We Understood the Scientific Basis of Climate Change in the 19th Century
In order to undermine efforts to address the problem, skeptics like to argue that man-made climate change is a new and unproven theory. Actually scientists understood the relationship between pouring billions of tons of carbon dioxide into the atmosphere and the warming of the planet long before cars were invented.
French mathematician and physicist Joseph Fourier is credited with discovering the "greenhouse effect" in 1824, although he never referred to it as that. He discovered that Earth's atmosphere allowed the planet to be warmer than it would be without one and suggested that human activity could alter the earth's climate. And about 25 years later in 1859 an English scientist named John Tyndall discovered that water vapor and carbon dioxide (CO2) trapped heat in our atmosphere.

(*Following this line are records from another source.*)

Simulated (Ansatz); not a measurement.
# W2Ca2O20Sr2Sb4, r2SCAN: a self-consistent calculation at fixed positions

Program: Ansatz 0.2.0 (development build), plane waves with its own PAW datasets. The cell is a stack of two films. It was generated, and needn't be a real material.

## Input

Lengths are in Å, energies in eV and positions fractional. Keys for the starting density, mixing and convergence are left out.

These discoveries led to Swedish chemist Svante Arrhenius's groundbreaking research in the 1890s. He published calculations in 1896 showing how much the temperature would increase for each unit of carbon dioxide introduced into our atmosphere. The few scientists who were paying attention, however, thought that the results of this warming would be far in the future and of no particular concern to humans. They had no idea of the population increases and new inventions of the 20th century.
By the 1930s scientists had noticed that the earth's temperature was beginning to rise, although many believed it might be a natural phenomenon. But English steam engineer Guy Stewart Callendar argued that it was the result of greenhouse gas emissions and that the warming trend would continue. He was correct and by the 1950s climate scientists thought it might be wise to track warming in the atmosphere.
History.aip.org: "In the 1950s, Callendar's claims provoked a few scientists to look into the question with far better techniques and calculations than earlier generations could have deployed. This research was made possible by a sharp increase of government funding, especially from military agencies that wanted to know more about the weather and geophysics in general. Not only might such knowledge be crucial in future battles, but scientific progress could bring a nation prestige in the Cold War competition. The new studies showed that, contrary to earlier crude assumptions, CO2 might indeed build up in the atmosphere and bring warming. In 1960 painstaking measurements of the level of the gas in the atmosphere by Charles Keeling, a young scientist with an obsession for accuracy, drove home the point. The level was in fact rising year by year."
"During the next decade a few scientists worked up simple mathematical models of the planet's climate system and turned up feedbacks that could make the system surprisingly sensitive. Others figured out ingenious ways to retrieve past temperatures by studying ancient pollen and fossil shells. It appeared that grave climate change could happen, and in the past had happened, within as little as a century or two. This finding was reinforced by more elaborate models of the general circulation of the atmosphere, an offshoot of a government-funded effort to use the new digital computers to predict (and perhaps even deliberately change) the weather. Calculations made in the late 1960s suggested that in the next century, as CO2 built up in the atmosphere, average temperatures would rise a few degrees. But the models were preliminary, and the 21st century seemed far away."
We have understood the relationship between greenhouse gases and climate change for quite some time. Perhaps if more people understood that we could spend less time debating the causes of global warming and more time discussing what to do about it.